When this happened to us, it felt like we were strolling down a sunny path, with this bright future laid out before us, and then, out of nowhere, a storm appears and causes a landslide right under our feet. We were left with so many questions, so many uncertainties, and so many feelings of sadness and fear. The worst was how isolated we felt. We guessed we weren’t the only ones going through this, and as the years have passed and more people have talked about their experiences, we now know that we definitely weren’t the only ones. In that moment, though, no one wants to advertise, let alone admit to anyone else that they didn’t pass. So then, it’s basically just your family and the school that are aware of it, and so you just have to wait while the school helps you to figure out how you’re going to move forward.

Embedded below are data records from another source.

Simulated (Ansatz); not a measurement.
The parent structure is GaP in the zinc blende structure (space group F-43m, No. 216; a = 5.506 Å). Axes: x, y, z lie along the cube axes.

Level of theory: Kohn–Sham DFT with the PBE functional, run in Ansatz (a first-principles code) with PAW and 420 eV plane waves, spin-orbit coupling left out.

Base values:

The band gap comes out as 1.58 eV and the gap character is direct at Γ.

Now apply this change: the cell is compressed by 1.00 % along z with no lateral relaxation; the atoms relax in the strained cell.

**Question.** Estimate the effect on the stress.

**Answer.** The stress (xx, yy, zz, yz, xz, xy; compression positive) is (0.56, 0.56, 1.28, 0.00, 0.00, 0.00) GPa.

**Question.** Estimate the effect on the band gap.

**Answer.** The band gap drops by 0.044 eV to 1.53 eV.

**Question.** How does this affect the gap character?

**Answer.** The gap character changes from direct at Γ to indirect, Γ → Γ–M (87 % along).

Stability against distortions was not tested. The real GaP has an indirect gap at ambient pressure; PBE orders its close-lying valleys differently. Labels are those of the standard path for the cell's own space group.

For us, we had to use the first month of third year as a study rotation for my student to study and retake boards. We didn’t even know if they had passed when they started their first rotation. We were two weeks into the first rotation when we opened the email telling us they had passed and we felt like we could finally breathe. That all seems like it was so easy now that I’m looking back on it, but it was really hard. Yes, they had to study again, and I actually ended up leaving for the last two weeks to go stay with family so they could completely focus, but the real hard part, for me at least, was having to deal with my feelings on my own. I know I didn’t need to do that, and my student would have loved to have been able to comfort me, but it felt like I wasn’t allowed to ask for comfort. After all, I wasn’t the student, I wasn’t the one who had put in all that work, only to find out they had failed and would have to do it all over again. I wasn’t the one who was feeling like a failure, and most of all, I didn’t want to make that feeling worse by letting them know how sad I was. So the whole experience felt even more isolating. All I could do was sit on the sidelines, cheering on my student, being the supportive spouse, while quietly crying in the shower so they couldn’t hear me. When I went to visit family for the last two weeks, I wished I had done that sooner. I could talk to my family, and feel their support. They made sure to keep me entertained with lots of distractions while I was there, and I felt a lot better when I came home.


Wait! Isn’t this supposed to be a blog with advice on how to support your student after failing boards? So, what I’m telling you is to just suck it up for your student, cry alone, and leave for a bit? No!!! I know now that that was not the way to do it, because I finally know now why I felt so sad. I was grieving all the plans I had made in my head, and being forced to face the unknown, and just walk off a cliff. I was sad that while seemingly everyone else was enjoying their summer with their student and getting to start the fabled wonderful third year, I had to watch them in silence. I was scared because I didn’t know what was going to happen next, let alone the terror of having absolutely no control over the outcome.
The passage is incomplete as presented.